This review was first written for the British Theatre Guide
Having sung the role of Floria Tosca on many previous occasions, Claire Rutter is on commanding form from the moment she enters the chapel, jealously believing that her lover Cavaradossi is dallying with another woman. Her Tosca is spirited rather than gentle, steely in both voice and demeanour, but she has a softness too—melting as Cavaradossi soothes her with words of love, tender and passionate in her act II aria "Vissi d’Arte" ("I Lived for Art").

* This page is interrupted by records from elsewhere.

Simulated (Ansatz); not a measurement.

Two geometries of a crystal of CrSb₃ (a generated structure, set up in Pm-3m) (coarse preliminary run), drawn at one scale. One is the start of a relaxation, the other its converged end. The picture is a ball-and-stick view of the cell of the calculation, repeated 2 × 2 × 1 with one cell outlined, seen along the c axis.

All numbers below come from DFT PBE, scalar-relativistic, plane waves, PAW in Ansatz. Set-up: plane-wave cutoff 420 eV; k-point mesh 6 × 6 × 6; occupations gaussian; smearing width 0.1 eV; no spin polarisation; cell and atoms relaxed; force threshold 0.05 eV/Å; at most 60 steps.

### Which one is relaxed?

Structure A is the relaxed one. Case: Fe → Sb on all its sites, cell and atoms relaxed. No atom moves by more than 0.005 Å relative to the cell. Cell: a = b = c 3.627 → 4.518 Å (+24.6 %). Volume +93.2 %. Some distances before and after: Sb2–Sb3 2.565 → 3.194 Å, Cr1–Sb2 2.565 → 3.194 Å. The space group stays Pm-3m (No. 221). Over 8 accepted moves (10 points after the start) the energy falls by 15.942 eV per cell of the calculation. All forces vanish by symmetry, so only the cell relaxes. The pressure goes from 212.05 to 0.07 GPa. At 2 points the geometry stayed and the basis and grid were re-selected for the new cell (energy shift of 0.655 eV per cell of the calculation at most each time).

Rutter is well matched with Gwyn Hughes Jones (replacing Hector Sandoval at this performance) as the painter Cavaradossi and the duo share a convincing chemistry. Thus, it becomes entirely believable that Tosca would betray the whereabouts of escaped prisoner Angelotti (Daniel Grice) to end her lover’s torture and contemplate submitting to the carnal desires of the evil police chief Scarpia — and even murder — in her attempts to save him.
Hughes Jones also persuasively portrays the affection he feels for Tosca in the richness and depth of his tenor, most memorably during his act III reminiscences in the hour before death and "O Dolci Mani" ("Oh Sweet Hands"), as he admires Tosca’s courage and ingenuity in the face of danger.
Mark S Doss as Baron Scarpia is a formidable adversary for the couple from the outset: almost a pantomime villain without redeeming features, always scheming towards his own ends with menace and sadistic glee. The American baritone gives a full-blooded performance that is suave and full of narcissistic swagger.
Ashley Martin-Davis’s design is a suitably atmospheric and forbidding setting for the unfolding drama; the huge statue looming over the condemned in Rome’s Castel Sant’ Angelo in act III foreshadows approaching catastrophe.
WNO’s orchestra is at its finest, conducted here by the assured baton of Timothy Burke, rather than the laureate Carlo Rizzi. There are sections of contrasting sweetness and purity, with the strings underlining Tosca and Cavaradossi’s many expressions of mutual devotion. But all the soul-stirring tension of Puccini’s score is given full rein, rising to a crescendo in the final Act as the reality of her lover’s demise dawns on a horrified Tosca and she decides to take charge of her own fate.